04:20  RESIDENTIAL / BARNS: Not much has changed except for some of the fronts of the houses. There used to be grass from the homes to the road. The parkette is new – it used to be a day-time change room and washroom for ladies who worked at the TTC. 

05:11  PERSONAL HISTORY FAMILY LIFE : Craig’s family was born in Canada. His mother’s grandfather immigrated from Bath, England. HIs family lived above a German bakery on St. Clair (between Wychwood and Christie), beside the current [Maple] paint store. That was the first home they had in the area. They moved to Winona, and from there to Davenport (where he was born in 19510, before ending up on Benson

 6:04  Anne still owns the family house on Wychwood Ave. that they bought a year after they immigrated to Canada. When she first moved there with her family (one sister and her parents), they lived on the first floor of the house while renting out the second floor until the arrival of her baby brother.

06:40  ENTERTAINMENT: Anne feels the area around Wychwood has changed – there are more people now. There used to be the Vaughan Theatre on St Clair where Anne spent a lot of time. Craig also refers to the Christie Theatre (where the Salvation Army store is currently).   

07:12  SHOPS: There used to be many little stores on the neighbourhood streets that are no longer there because of changes to the by-laws. She explains that once an owner dies a store can no longer exist and the property becomes a residential  property only. There used to be a (candy)store on Helena that is no longer there.  She refers to the little store at Arlington and Tyrell that still stands.   
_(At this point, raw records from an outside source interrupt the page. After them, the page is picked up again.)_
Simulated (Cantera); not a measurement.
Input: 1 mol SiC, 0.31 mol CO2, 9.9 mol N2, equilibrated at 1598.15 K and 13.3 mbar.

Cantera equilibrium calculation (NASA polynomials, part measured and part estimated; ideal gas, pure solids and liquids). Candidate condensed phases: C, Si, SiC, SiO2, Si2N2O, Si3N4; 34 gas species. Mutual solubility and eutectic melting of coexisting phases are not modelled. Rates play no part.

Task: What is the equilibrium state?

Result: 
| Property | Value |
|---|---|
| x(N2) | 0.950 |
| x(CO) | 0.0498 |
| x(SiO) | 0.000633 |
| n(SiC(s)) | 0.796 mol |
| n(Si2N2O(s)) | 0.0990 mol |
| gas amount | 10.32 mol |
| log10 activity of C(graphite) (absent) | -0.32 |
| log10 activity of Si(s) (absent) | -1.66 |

 07:55  Anne remarks on the embedded neighbourhood stores. She mentions a candy store on Helena – here used to be candies that were 5 for a penny.  They used to call it the “old lady store” because the owner happened to be older.  It’s a house now. It was close to the middle of Helena. There was a store on Greensides and another on Benson where Craig hung out. They discuss the store hours. 

9:30  There was an A&P, Reitman’s and Krege’s on St. Clair. They talk about Kresge’s lunch counter and going there for pies and 45s (records). Craig refers briefly to Woolworth’s which was also on St. Clair (before Anne’s time).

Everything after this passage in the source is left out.